Permanently Impermanent on the Net Nation



Rebecca wearing her grandfather's glasses in 2002

Back in that other century it seemed to me that change was slow and almost not noticeable. But then you reach my 77 years and suddenly I no longer avoid looking at the Vancouver Sun obituaries.

In that past century if I wanted advise on roses I went to Janet Wood who was the rose lady. There were equivalent experts for ferns, clematis, dwarf conifers, etc. Now for advice all I can do is look at myself in the mirror and then Google.

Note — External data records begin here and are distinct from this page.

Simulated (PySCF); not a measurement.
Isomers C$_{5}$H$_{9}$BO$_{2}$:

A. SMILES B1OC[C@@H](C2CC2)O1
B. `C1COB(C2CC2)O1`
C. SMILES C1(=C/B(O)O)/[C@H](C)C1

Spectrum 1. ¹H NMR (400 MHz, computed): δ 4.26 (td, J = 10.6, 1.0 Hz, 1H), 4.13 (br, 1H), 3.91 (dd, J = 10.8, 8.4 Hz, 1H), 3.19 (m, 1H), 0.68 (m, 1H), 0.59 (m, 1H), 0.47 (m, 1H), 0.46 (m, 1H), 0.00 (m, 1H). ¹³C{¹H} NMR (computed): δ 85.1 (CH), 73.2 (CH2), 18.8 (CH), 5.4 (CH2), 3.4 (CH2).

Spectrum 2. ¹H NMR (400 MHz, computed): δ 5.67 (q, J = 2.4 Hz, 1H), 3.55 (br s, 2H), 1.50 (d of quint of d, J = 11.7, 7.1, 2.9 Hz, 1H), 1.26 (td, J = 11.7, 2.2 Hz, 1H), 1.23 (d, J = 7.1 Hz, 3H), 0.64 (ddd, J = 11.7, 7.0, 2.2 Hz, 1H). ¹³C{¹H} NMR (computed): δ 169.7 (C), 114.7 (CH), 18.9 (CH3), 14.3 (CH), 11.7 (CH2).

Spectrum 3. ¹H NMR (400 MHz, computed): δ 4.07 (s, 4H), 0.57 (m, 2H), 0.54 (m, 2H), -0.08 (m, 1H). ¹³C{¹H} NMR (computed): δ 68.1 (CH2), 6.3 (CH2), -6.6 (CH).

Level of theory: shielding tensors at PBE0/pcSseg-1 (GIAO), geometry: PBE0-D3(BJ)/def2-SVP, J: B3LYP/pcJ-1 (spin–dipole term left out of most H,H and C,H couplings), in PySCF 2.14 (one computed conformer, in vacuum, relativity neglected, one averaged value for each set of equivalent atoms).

I bought my first medium format camera, a Mamiya RB-67 in 1977 and it was only about 15 years ago when they stopped making them in versions that were almost digital. Now any digital camera, as your iPhone is rendered old-hat within a couple of years.




There were some who said that the internet was permanent. Anything you put into it was there in perpetuity. I have found that this is not true.

My web page and blog are domain name and web hosted by a company called Net Nation. At one time they were here in Vancouver by the Bentall Centre. They have long been purchased by a US company.

Somehow this company has never been able to catch on the efficient idea of billing me for both services at the same time. Twice in a near past year I suffered the indignity of not remembering that my credit card had a new expiry date. My web page was yanked as somehow I did not heed the Net Nation warning. In the case of the web page it took about a whole week for bits of it to slowly come to a zero/one reality. I have learned my lesson. But every time I am asked by the company how I would like to have them improve their service they ignore my suggestion of billing me one a year.

A friend in Portland, Curtis Daily, the baroque string bassist, informed me a month ago that the lead photo of my granddaughter Rebecca on my web page was gone and replaced by code gobbledegook. My friend artist, but former designer, Ian Bateson has told me that my 2004-designed web page by the local Skunkworks has coding that has expired its relevancy.

The folks at Skunkworks are busy trying to remedy the situation. I was asked to provide them with the password for my web page. Are you kidding? Would I remember a password from 2004. All this has been solved and soon, I hope, Rebecca will be back where she belongs at the start of my web page.

But all this shows you just how impermanent anything related to the web and things digital.
If Dante were alive he would assign the darkest hole in hell to those who invented pin numbers and passwords. They would share their ultra-hot darkness with Steve Jobs who ruined this century with his iPhone.